If U.S. conservatives have made any useful contribution to anti-poverty policy, it’s driving home this crucial point: family structure matters. The whole vicious cycle of intergenerational poverty usually begins with teen pregnancy and unwed births.
Yet House Republicans this week proposed to gut federal programs that aim at reducing teen pregnancies. How do conservatives square their antipathy to such programs with their understanding of the risks and disadvantages of growing up in poor families headed by unmarried mothers?
You might think the answer is obvious: Mistrustful of government in general, Republicans don’t believe it knows how to do anything as complicated as promoting responsible sexual behavior. Ok, but the same Republicans who called for cutting spending on prevention programs also voted to boost spending on federal abstinence programs.
So let me get this straight: Republicans believe that Washington is hopelessly incompetent when it comes to encouraging young girls to take every precaution against an unwanted pregnancy, but masterful in persuading them not to have sex at all. There’s little evidence to support this view, but in the GOP of Norquist and Bachmann, facts are no match for dogma.
Here’s what happened: On Wednesday, a House Appropriations subcommittee voted out a bill that slashed funding for the Teen Pregnancy Prevention Program (TPPP) from $105 to $20 million in FY 2013. At the same time, it increased spending on abstinence-only programs from $5 to $20 million. This is political catnip to social conservatives, who believe government’s only legitimate role is to encourage kids to “just say no” to sex.

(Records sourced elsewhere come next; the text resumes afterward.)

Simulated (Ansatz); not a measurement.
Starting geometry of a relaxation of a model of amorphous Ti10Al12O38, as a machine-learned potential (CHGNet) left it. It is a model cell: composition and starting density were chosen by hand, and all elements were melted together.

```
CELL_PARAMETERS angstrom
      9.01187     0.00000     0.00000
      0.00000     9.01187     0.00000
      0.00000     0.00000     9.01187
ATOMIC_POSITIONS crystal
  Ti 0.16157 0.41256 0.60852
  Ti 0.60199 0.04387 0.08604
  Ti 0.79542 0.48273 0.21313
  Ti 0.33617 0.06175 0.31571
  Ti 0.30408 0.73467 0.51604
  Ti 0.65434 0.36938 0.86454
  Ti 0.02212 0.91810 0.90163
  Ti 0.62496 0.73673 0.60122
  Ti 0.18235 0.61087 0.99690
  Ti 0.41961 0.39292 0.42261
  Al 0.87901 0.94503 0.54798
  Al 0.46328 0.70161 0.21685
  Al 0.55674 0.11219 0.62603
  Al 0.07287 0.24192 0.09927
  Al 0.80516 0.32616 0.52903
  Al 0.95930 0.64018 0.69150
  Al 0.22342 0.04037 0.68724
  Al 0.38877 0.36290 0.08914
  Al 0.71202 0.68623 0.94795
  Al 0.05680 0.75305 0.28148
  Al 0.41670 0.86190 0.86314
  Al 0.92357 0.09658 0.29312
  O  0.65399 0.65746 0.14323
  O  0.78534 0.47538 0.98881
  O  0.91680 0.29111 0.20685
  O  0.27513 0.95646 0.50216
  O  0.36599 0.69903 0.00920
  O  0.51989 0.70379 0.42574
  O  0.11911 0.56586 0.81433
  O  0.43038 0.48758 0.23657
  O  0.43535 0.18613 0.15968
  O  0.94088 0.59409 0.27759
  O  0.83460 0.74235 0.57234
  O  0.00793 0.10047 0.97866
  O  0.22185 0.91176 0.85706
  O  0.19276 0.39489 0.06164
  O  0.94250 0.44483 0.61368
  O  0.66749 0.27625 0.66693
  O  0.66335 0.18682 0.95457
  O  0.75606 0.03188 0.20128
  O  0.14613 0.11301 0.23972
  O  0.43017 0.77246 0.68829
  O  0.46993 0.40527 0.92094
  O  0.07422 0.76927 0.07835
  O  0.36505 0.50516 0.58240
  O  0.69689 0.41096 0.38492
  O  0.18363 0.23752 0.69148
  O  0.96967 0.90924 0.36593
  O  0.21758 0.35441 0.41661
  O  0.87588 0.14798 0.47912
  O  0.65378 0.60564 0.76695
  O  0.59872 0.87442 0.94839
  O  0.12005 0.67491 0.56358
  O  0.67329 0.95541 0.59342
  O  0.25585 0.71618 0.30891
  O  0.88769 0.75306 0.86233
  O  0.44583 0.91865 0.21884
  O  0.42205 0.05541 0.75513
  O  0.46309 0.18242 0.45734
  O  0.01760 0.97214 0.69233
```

According to the authoritative National Campaign to Prevent Teen and Unplanned Pregnancy, the TPPP programs are strictly evidence-based. Prevention programs that don’t produce measurable changes in teen’s behavior don’t get funded. In contrast, subcommittee Republicans put no such requirements on the new funding for abstinence-only programs.
As it happens, I think abstinence is a good message for teen girls. The Campaign notes that abstinence education is part of some of the TPPP programs that would lose funding if the House gets its way. But it’s hardly foolproof, and it’s not part of many programs that have proven effective in reducing teen pregnancies. These generally offer information, education and counseling to help kids understand why and how to avoid pregnancy (through some mix of delaying sex or using contraception if they are having sex). They don’t actually offer teens contraceptives. Cutting their funding will hardly dent the national debt, but it will lead to higher rates of teen pregnancy.
The subcommittee proposal may go to the full House Appropriations Committee next week. It also eliminates entirely the $294 million Title X Family Planning Program, and, for good measure, bars funding to implement various provisions of the Affordable Care Act (aka, “Obamacare”) including those that help prevent unintended pregnancy.
Fortunately, there’s zero chance that the Senate (which already has passed a bill that keeps TPPP funding intact) will go along with House GOP’s jihad against federal pregnancy prevention efforts. In fact, it’s tempting to dismiss the whole thing as a yet another empty exercise in Tea Party posturing and pressure group pandering.
But this small episode highlights a besetting liability for today’s radicalized Republican Party: an unwillingness to test its ideological or moral preconceptions against actual evidence about how public policies work. This “faith based” approach to policy making – or willful ignorance – will likely be the Tea Party’s downfall.